A simple Google search will quickly highlight the prejudice, fake news and the misunderstandings associated with man’s most trusted companion and tool — the beard.

But there is a group that is standing up to this soft form of discrimination, and in a similar vein to the Campaign for Real Ale (Camra), the Beard Liberation Front (BLF) seeks to preserve, help and fight on behalf of the simple beard-wearer.

The founder and organiser of the group, trade union official Keith Flett, has been heading the front since its establishment in 1995, at the dawn of New Labour and its more corporate, clean shaven brand of politics.

“There is an age-old prejudice that if you’re wearing a beard, you’re hiding something,” Flett explains. This prejudice perhaps goes far in explaining the distinct lack of beard-wearers in British politics and media.

“So, for example, the idea is that if you’re reading the BBC news and you’re wearing a beard, maybe you’re not being quite as honest as you should be,” said Flett. “Although, many people on the left would say — well, the BBC isn’t being honest at all anyway…”

Flett has been the bearded face of the BLF since before the third millennium — set up to campaign against pogonophobia, stir debate and, he says, provide a general relief from the more serious forms of discrimination by providing light, sometimes comic, beard commentary.

“It’s not a formal organisation and I’m not sure why it would need to be — it’s a very informal network,” Flett says of the BLF’s membership base.

“We don’t have a physical presence — so you’re not going to see the BLF turning up in person at a picket line or anything like that,” he says.

“In that way it fits into the modern era, ideally suited for social media and the online world — perhaps it was before its time.”

The majority of the BLF’s views and commentary can be found on Flett’s personal Wordpress site, where he and the front put up opinion pieces, news announcements as well as run their famed “Beard of the Year” poll.
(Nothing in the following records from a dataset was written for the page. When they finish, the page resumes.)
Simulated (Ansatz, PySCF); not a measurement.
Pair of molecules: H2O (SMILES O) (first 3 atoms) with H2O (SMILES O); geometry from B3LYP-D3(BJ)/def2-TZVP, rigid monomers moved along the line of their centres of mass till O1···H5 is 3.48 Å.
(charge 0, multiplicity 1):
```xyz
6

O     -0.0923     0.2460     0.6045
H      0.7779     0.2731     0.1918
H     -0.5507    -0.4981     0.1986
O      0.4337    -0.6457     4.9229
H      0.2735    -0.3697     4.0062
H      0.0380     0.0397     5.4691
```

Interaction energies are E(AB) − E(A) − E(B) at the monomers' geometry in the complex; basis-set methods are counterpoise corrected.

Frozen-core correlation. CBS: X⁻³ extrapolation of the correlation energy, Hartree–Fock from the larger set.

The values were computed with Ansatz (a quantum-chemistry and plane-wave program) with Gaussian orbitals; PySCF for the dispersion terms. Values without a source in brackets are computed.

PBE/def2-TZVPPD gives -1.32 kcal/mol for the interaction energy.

And while it is no Momentum and doesn’t have a fresh supply of university graduates manning its desks, it has been a consistent and constant online presence over the years.

“It’s always been a less than serious thing — it’s not entirely unserious — but it does fall mainly on that side,” admits Flett.

“We do sometimes get involved in slightly more serious things — but it’s probably about 10 per cent of the stuff we do,” Flett tells me.

When the BLF does get involved in campaigns for the acceptance of beards, or in defence of them, it does so in a number of specific cases.

“The most well-known thing that pops up all the time is people not being allowed to wear or work with respirators because of their beards,” says Flett.

“I mean obviously if you have a ZZ Top beard the respirator won’t work … but provided you’ve got a relatively normal beard it will be absolutely fine.”

He recalls the recent case of a Northern Ireland-based police officer, who took the force to a tribunal for disciplining him because of his beard.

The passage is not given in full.